Dovetailing last week’s decision by the European General Court that Iran’s Bank Mellat be removed from the European Union’s sanctions list (see last week’s entry on this blog), the court on Tuesday declared that Bank Saderat should similarly be removed. Reports emerged today that the Court opined that the EU did not have enough evidence to support the position that Bank Saderat is involved in Iran’s alleged pursuit of nuclear weapons. Notably Bank Saderat is considered Iran’s largest bank.
Is everything back to normal? No. Saderat is not off the hook. Reports say that the EU have two months to appeal, and it remains whether there any over-arching EU regulations prohibiting the actions of Iranian banks would still put a damper on Saderat’s ability to transact business in the European Union. That said, if for some reason Bank Saderat is allowed to once again operate effectively in Europe it could enable Iran to purchase necessary goods and can also fuel personal transfers to and from Iran, such as family remittances, etc. By removing a barrier to entry for funds transfer in Iran the EU could also be indirectly fueling the rapid decline of the Rial’s value.
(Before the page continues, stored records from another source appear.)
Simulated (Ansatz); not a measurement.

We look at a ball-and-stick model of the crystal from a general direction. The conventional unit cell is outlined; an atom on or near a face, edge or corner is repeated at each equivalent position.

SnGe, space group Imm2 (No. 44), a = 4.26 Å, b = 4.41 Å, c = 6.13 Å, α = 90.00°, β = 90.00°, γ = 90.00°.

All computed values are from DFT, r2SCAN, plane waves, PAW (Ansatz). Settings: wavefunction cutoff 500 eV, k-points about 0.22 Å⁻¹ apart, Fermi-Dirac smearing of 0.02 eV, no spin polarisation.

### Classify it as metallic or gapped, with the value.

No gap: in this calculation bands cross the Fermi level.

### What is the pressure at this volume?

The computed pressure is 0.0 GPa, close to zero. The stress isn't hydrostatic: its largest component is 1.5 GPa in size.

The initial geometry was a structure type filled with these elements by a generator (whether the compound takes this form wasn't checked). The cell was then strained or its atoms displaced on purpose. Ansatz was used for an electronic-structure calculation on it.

In other news, the Office of Foreign Assets Control (OFAC) today announced that a number of Iranian entities such as the Islamic Republic of Iran Broadcasting (IRIB), the head of the IRIB, and the Iranian Cyber Police were added to the Specially Designated Nationals (SDN) list. OFAC also published a guideline on issues related to rendering humanitarian assistance to Iran. This is arguably a very necessary document as the industry is wrought with misunderstanding about what laws do and do permit, preventing a number of [legally authorized] transactions from taking place due to overly cautious private sector entities who either don’t know the law, don’t care to parse through the law, or are just afraid of anything related to Iran.